Brazil's fight for food security has taken a hit with new data revealing that the country has failed to produce nutritious food and implement a strong agricultural sector.
According to data from the Perseu Abramo Foundation, Brazil's efforts to tackle hunger have seen dramatic setbacks under the presidency of Michel Temer.
Over the past two decades, Brazil had made significant gains in improving food security for the country's most vulnerable. The report attributed this to increases in the minimum wage and improved education.

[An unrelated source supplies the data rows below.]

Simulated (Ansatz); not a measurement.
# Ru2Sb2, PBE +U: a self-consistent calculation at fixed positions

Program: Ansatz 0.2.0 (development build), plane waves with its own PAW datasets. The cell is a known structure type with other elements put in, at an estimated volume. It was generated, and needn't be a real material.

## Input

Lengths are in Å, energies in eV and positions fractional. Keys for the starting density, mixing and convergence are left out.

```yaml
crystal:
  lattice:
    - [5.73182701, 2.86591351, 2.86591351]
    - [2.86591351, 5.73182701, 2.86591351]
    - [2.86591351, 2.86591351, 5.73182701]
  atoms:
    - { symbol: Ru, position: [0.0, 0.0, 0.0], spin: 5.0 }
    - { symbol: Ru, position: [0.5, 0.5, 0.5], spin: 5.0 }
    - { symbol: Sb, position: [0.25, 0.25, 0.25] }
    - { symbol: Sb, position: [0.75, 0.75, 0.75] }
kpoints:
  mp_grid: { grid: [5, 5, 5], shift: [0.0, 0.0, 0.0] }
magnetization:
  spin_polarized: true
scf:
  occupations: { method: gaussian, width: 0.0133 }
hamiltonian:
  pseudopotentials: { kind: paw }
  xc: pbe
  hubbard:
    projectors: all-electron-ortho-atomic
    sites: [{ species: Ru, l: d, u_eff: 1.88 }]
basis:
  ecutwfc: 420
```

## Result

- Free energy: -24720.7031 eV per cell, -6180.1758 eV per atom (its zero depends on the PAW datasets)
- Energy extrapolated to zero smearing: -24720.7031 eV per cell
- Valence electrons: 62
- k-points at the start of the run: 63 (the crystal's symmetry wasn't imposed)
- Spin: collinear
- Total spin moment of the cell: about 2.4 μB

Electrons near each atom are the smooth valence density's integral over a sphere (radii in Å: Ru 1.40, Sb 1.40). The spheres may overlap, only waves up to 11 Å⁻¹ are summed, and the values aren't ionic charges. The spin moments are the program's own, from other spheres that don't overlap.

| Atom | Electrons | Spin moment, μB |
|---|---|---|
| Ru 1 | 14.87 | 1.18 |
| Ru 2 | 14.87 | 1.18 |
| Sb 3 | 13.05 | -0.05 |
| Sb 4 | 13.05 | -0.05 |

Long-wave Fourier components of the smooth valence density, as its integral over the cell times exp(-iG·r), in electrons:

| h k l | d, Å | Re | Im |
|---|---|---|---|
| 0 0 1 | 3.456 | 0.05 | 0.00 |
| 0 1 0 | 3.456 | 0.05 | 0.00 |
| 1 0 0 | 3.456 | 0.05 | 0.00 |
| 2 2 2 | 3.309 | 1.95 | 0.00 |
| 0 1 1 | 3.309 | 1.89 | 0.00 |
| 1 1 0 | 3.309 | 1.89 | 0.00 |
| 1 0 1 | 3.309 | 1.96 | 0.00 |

Other factors mentioned included:
— The approval of the Dietary and Nutritional Organic Law in 2006
— The 2009 Constitutional amendment which included a paragraph guaranteeing the right to food
— A series of intersectional policies unifying food production and consumption including the Food Acquisition for Family Agriculture Program and National School Alimentation Program
— Cistern programs for human consumption in semi-arid regions and regions that have suffered severe droughts in Brazil's northeast
— Public health campaigns to promote healthy eating
But the growing influence of the agribusiness lobby in Brazilian politics has eroded these gains, the report found. The effects of Temer's austerity measures and proposed pension reforms have also reduced marginalized community's access to food security.
According to the report, these setbacks ignore the rights of traditional communities in Indigenous territories and quilombos.